The U.S. Department of the Treasury has initiated a significant, multi-phase sanctions campaign against the individuals and entities enabling vast cyber scam operations across Southeast Asia. These operations, which include forced labor camps and sophisticated technical infrastructure, are responsible for stealing over $10 billion from Americans in 2024 alone1. This article examines the technical and operational details of these sanctions, the mechanics of the scams they target, and the implications for security professionals.
The Treasury’s Office of Foreign Assets Control (OFAC) has targeted both the physical compounds where scams are run and the technical services that host them. This represents a strategic shift from solely pursuing the end perpetrators to dismantling the entire support ecosystem. The sanctions block all property of designated persons within U.S. jurisdiction and generally prohibit U.S. persons from transacting with them. Violations can result in civil or criminal penalties8.
Summary for Leadership: A Two-Pronged Sanctions Strategy
The U.S. response has evolved into a coordinated strategy targeting the scam industry’s core components. The first phase, executed in May 2025, focused on the technical enablers. The second phase, announced in September 2025, targeted the physical operators and financiers on the ground. This approach aims to disrupt the entire kill chain, from infrastructure provisioning to cash-out operations. The scale is immense, with reported losses to Americans seeing a 66% increase from the previous year1.
* **Phase 1 (Infrastructure):** Sanctions against Funnull Technology Inc., a Philippines-based company that provided critical hosting services, domain generation algorithms (DGAs), and infrastructure for hundreds of thousands of scam websites2.
* **Phase 2 (Operators):** Sanctions against 19 entities and individuals across Myanmar, Cambodia, and Laos, including armed groups, casino owners, and property developers operating scam compounds13.
The Technical Enablers: Funnull Technology Inc.
The May 2025 action against Funnull Technology Inc. and its administrator, Liu Lizhi, provides a clear case study in how criminal enterprises leverage legitimate infrastructure2. Funnull operated as a bulletproof hosting provider specifically for cyber scams. Their tactics included purchasing IP addresses in bulk and using DGAs to constantly rotate the domains hosting fraudulent platforms, making takedowns and blocklisting efforts less effective. This infrastructure was directly linked to over $200 million in U.S. victim losses, with an average loss exceeding $150,000 per individual. In a notable 2024 campaign, Funnull maliciously altered a repository of web developer code to redirect visitors from legitimate websites to its scam and gambling sites. This action was taken in close coordination with the FBI, which published a cybersecurity advisory with technical indicators of compromise (IOCs)2.

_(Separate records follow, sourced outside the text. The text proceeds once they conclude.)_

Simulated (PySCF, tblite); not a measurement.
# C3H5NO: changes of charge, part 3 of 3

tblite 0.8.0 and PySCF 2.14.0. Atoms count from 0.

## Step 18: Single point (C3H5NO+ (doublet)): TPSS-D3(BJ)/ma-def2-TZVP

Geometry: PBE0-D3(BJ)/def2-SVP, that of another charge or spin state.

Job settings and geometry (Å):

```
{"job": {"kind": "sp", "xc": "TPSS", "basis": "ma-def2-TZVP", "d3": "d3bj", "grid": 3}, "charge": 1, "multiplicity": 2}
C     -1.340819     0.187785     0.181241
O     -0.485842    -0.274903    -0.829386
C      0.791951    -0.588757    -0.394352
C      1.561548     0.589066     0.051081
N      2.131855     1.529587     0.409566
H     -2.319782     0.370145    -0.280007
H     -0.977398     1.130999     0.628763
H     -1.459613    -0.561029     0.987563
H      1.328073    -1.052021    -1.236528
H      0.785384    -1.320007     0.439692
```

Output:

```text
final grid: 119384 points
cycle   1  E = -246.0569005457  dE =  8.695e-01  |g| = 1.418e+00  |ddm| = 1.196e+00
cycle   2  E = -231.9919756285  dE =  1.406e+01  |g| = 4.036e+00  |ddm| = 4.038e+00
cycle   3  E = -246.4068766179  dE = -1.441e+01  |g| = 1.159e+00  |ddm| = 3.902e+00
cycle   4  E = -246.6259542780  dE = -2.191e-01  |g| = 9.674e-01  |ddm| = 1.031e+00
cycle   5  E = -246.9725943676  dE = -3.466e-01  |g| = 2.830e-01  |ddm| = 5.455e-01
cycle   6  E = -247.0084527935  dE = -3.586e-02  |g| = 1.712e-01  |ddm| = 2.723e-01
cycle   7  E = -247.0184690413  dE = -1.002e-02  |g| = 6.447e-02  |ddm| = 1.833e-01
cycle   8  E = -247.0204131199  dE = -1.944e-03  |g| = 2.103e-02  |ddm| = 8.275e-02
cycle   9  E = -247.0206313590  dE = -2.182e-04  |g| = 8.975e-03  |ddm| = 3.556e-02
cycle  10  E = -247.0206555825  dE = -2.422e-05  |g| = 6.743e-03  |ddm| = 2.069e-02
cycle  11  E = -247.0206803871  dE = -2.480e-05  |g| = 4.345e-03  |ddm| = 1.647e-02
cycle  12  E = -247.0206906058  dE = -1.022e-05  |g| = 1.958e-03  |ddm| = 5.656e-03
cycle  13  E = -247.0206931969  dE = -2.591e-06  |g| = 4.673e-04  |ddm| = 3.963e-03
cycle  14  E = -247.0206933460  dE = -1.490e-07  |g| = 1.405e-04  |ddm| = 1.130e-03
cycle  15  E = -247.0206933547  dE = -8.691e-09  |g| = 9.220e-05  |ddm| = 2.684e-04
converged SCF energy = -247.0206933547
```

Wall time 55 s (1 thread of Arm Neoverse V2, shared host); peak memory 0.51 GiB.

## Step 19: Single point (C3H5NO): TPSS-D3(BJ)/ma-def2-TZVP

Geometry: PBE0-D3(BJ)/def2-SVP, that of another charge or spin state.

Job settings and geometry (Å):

The Physical Operations: Scam Compounds and “Pig Butchering”
The September 2025 sanctions reveal the grim reality of the physical operations. The scams are largely run from compounds in Special Economic Zones or conflict areas, such as the Shwe Kokko compound in Myanmar, established by the sanctioned Yatai International Holdings Group and the Karen National Army (KNA)1. In Cambodia, former casinos in Sihanoukville have been repurposed as fraud centers1. These operations rely on human trafficking and forced labor. Individuals are lured with fake job offers, trafficked into these compounds, and then subjected to debt bondage, forced to defraud strangers online under threat of violence1.
The primary scam is known as “pig butchering,” a long-term romance or friendship scam. The term refers to the process of “fattening” a victim with trust before “butchering” them for their assets. Operators build trust with victims over time before guiding them to fake cryptocurrency investment platforms, where deposited funds are immediately stolen4. The use of cryptocurrency, particularly stablecoins, is a critical component. As noted by security expert Alice Frei, “They let scammers instantly transfer stolen funds from a victim in the U.S. to a criminal compound in Southeast Asia”5.
Sanctioned Entities and Their Roles
The OFAC designations name specific entities and detail their functions within the criminal ecosystem, providing valuable intelligence for network analysis and due diligence processes.
Country | Entity/Individual | Role/Function | Reference |
---|---|---|---|
Myanmar | Saw Chit Thu (KNA leader), Tin Win, Saw Min Min Oo | Leadership of armed group controlling Shwe Kokko compound | 3 |
Myanmar | Chit Linn Myaing Company, Chit Linn Myaing Toyota | Companies financing and supporting scam compound operations | 3 |
Cambodia | Dong Lecheng, Xu Aimin, Chen Al Len | Operators of scam compounds, including Golden Sun Sky Casino | 3 |
Cambodia | M D S Heng He Investment Co. Ltd., Su Liangsheng | Developer and owner of a scam compound; also owns Heng He Casino | 7 |
Cambodia | Chen Al Len | Linked to Try Pheap, a sanctioned Cambodian billionaire advisor | 3 |
Relevance and Implications for Security Professionals
This campaign is highly relevant for threat intelligence, fraud detection, and supply chain security teams. The technical specifics, such as the use of DGAs by Funnull, provide concrete IOCs that can be integrated into network monitoring and threat-hunting platforms. The detailed listing of sanctioned entities and individuals must be incorporated into due diligence and transaction screening systems to ensure compliance and avoid severe penalties.
The operational model—using forced labor to run sophisticated social engineering campaigns—highlights a complex threat that blends cyber and physical crime. Defensive strategies must account for the persistent and well-resourced nature of these groups. Furthermore, the explicit use of cryptocurrency for instant cross-border transfers underscores the need for enhanced financial transaction monitoring and collaboration between cybersecurity and financial crime units within organizations.
Conclusion
The U.S. Treasury’s sanctions represent a concerted effort to apply economic pressure on the entire ecosystem supporting Southeast Asia’s cyber scam industry. By targeting both the technical infrastructure and the physical operators, OFAC is attempting to disrupt a criminal enterprise that causes massive financial loss and severe human suffering. For security professionals, these actions provide a wealth of actionable intelligence on the tactics, techniques, and procedures (TTPs) of a significant threat actor group. Continuous monitoring of OFAC’s Specially Designated Nationals (SDN) list and integration of these updates into security and compliance systems is essential. The public is directed to report suspected internet crime to the FBI’s Internet Crime Complaint Center (IC3)8.